I have a 15 GB XML file which I would want to split it .It has approximately 300 Million lines in it . It doesn\'t have any top nodes which are interdependent .Is there any
I think you'll have to split manually unless you are interested in doing it programmatically. Here's a sample that does that, though it doesn't mention the max size of handled XML files. When doing it manually, the first problem that arises is how to open the file itself.
I would recommend a very simple text editor - something like Vim. When handling such large files, it is always useful to turn off all forms of syntax highlighting and/or folding.
Other options worth considering:
EditPadPro - I've never tried it with anything this size, but if it's anything like other JGSoft products, it should work like a breeze. Remember to turn off syntax highlighting.
VEdit - I've used this with files of 1GB in size, works as if it were nothing at all.
EmEditor
Not an Xml tool but Ultraedit could probably help, I've used it with 2G files and it didn't mind at all, make sure you turn off the auto-backup feature though.
Perhaps this question is actual still and I believe it can help somebody. There is an xml editor XiMpLe which contains a tool for splitting big files. Only fragment size is required. And there is also reverse functionality to link xml files together(!). It's free for non-commercial use and the license is not expensive too. No installation is required. For me it worked very good (I had 5GB file).
In what way do you need to split it? It's pretty easy to write code using XmlReader.ReadSubTree
. It will return a new xmlReader instance against the current element and all its child elements. So, move to the first child of the root, call ReadSubtree, write all those nodes, call Read() using the original reader, and loop until done.
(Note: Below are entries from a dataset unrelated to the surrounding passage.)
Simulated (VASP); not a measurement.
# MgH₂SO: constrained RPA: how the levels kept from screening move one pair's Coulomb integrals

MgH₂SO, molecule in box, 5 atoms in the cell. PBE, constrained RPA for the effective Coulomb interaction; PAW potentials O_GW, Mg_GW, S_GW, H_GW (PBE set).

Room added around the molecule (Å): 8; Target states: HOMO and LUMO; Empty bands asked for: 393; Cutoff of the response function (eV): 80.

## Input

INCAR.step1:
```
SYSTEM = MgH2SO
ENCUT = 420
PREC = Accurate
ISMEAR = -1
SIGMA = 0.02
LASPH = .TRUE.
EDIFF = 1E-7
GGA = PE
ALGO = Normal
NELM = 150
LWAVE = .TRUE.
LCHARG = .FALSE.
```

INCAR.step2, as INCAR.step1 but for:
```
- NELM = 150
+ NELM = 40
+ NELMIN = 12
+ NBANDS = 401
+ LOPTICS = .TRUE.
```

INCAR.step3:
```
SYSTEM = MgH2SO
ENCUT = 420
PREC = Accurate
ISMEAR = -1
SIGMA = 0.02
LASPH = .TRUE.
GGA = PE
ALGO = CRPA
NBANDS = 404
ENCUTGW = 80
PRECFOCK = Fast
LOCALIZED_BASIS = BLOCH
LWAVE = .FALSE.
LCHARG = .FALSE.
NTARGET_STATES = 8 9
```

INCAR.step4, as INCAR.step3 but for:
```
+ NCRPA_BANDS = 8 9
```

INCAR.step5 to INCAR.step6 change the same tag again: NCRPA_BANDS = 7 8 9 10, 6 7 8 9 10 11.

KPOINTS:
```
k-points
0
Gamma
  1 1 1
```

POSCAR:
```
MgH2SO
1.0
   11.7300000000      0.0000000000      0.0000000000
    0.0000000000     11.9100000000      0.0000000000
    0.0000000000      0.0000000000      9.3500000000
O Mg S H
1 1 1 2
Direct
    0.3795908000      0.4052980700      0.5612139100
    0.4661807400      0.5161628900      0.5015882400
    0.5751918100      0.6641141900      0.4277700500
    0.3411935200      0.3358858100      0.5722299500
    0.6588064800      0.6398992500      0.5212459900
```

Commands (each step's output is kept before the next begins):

Here is a low memory footprint script to do it in the free firstobject XML editor (foxe) using CMarkup file mode. I am not sure what you mean by no interdependent top nodes, or tag checking, but assuming under the root element you have millions of top level elements containing object properties or rows that each need to be kept together as a unit, and you wanted say 1 million per output file, you could do this:
split_xml_15GB() { int nObjectCount = 0, nFileCount = 0; CMarkup xmlInput, xmlOutput; xmlInput.Open( "15GB.xml", MDF_READFILE ); xmlInput.FindElem(); // root str sRootTag = xmlInput.GetTagName(); xmlInput.IntoElem(); while ( xmlInput.FindElem() ) { if ( nObjectCount == 0 ) { ++nFileCount; xmlOutput.Open( "piece" + nFileCount + ".xml", MDF_WRITEFILE ); xmlOutput.AddElem( sRootTag ); xmlOutput.IntoElem(); } xmlOutput.AddSubDoc( xmlInput.GetSubDoc() ); ++nObjectCount; if ( nObjectCount == 1000000 ) { xmlOutput.Close(); nObjectCount = 0; } } if ( nObjectCount ) xmlOutput.Close(); xmlInput.Close(); return nFileCount; }
I posted a youtube video and article about this here:
http://www.firstobject.com/xml-splitter-script-video.htm
QXMLEdit has a dedicated function for that: I used it successfully with a Wikipedia dump. The ~2.7Gio file became a bunch of ~1 400 000 files (one per page). It even allows you to dispatch them in subfolders.